Sunday, December 17-Third Sunday in Advent
Pilgrim Congregational Church
15 Common St, Southborough, MA 01772

Instruments of Peace

Silent PrayersPassage meditation will require you to choose a text that you can dig into for 20–30 minutes at a time, but it also must be memorable. As I mentioned, I chose the Prayer of St. Francis because it is poetic and easy-to-memorize while also supplying me with plenty to reflect on. As I go throughout my week, I often find words and phrases from the prayer coming back to me in specific situations. For this reason, I’m going to spend a few weeks going through the prayer here, helping us to think about the application of these words.

I use the text found in the Church of England’s Daily Prayer which is part of their newer liturgy, Common Worship. The text of the prayer is found on p. 408:

Lord, make me an instrument of your peace.
Where there is hatred, let me sow love;
where there is injury, pardon;
where there is doubt, faith;
where there is despair, hope;
where there is darkness, light;
where there is sadness, joy.
O Divine Master,
grant that I may not so much seek
to be consoled as to console,
to be understood as to understand,
to be loved as to love.
For it is in giving that we receive,
it is in pardoning that we are pardoned,
and it is in dying that we are born to eternal life.

It’s a beautiful text full of parallelism and thought-provoking turns of phase, isn’t it? Let’s start with that opening line:

Lord, make me an instrument of your peace.

The word “instrument” grabs my attention every time. In Latin, the word instrumentum literally means a piece of equipment used to build something. I like to think, however, of instrument here in a slightly different context: a device used to produce musical sound, a musical instrument.
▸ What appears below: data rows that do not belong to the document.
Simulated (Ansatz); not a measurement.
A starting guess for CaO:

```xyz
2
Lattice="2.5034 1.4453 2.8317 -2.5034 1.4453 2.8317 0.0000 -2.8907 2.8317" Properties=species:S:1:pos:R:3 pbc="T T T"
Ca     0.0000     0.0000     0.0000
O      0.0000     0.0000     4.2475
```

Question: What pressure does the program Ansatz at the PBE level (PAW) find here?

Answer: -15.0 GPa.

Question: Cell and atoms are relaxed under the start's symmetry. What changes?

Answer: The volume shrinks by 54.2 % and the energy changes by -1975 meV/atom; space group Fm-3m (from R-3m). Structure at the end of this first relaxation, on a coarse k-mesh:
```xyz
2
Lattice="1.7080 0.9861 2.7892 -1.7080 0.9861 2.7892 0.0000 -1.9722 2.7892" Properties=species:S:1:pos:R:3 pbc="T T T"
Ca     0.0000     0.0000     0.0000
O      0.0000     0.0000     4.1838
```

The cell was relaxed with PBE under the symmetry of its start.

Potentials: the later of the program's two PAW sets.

In either case the prayer begins with a request that the Lord—God—take hold of me and use me in order to bring God’s peace to earth. I prefer the musical meaning of instrument here because it allows me to imagine God vibrating my soul, playing beautiful music through me. The sound comes out and it creates peace and harmony—harmony, another musical term.

As inheritors of Heaven, we have a responsibility, a calling, to bring peace rather than division wherever we go. As I sit in a conference room, I must bring peace. As I walk my dog, I must bring peace. As I interact with students, friends, and family, I must bring peace. For peace to come through me, I must allow God to make beautiful music through me, vibrating my soul.

Jesus calls this out in the Beatitudes in Matthew 5 when he says: “Blessed are the peacemakers, for they will be called children of God” (v. 9). We are made to bring peace into this world.

A few years ago, I faced a challenging situation in which I had to be a part of a series of meetings between two colleagues who simply could not see eye-to-eye. Prior to the beginning of each meeting, I wrote this line at the top of my notepad: “Lord, make me an instrument of your peace.” That practice grounded me and kept me tuned into my role in the conversation: peacemaker.

This week reflect upon the parts of your life that feel like they lack peace. What is your responsibility, your duty, in the midst of that noise, that conflict, that distress? How can you become an instrument of God’s peace in these situations? Are you open to God making you an instrument of peace?

It may be as simple as slowing down and taking a series of deep breaths or repeating the opening line of this prayer in your mind over and over again.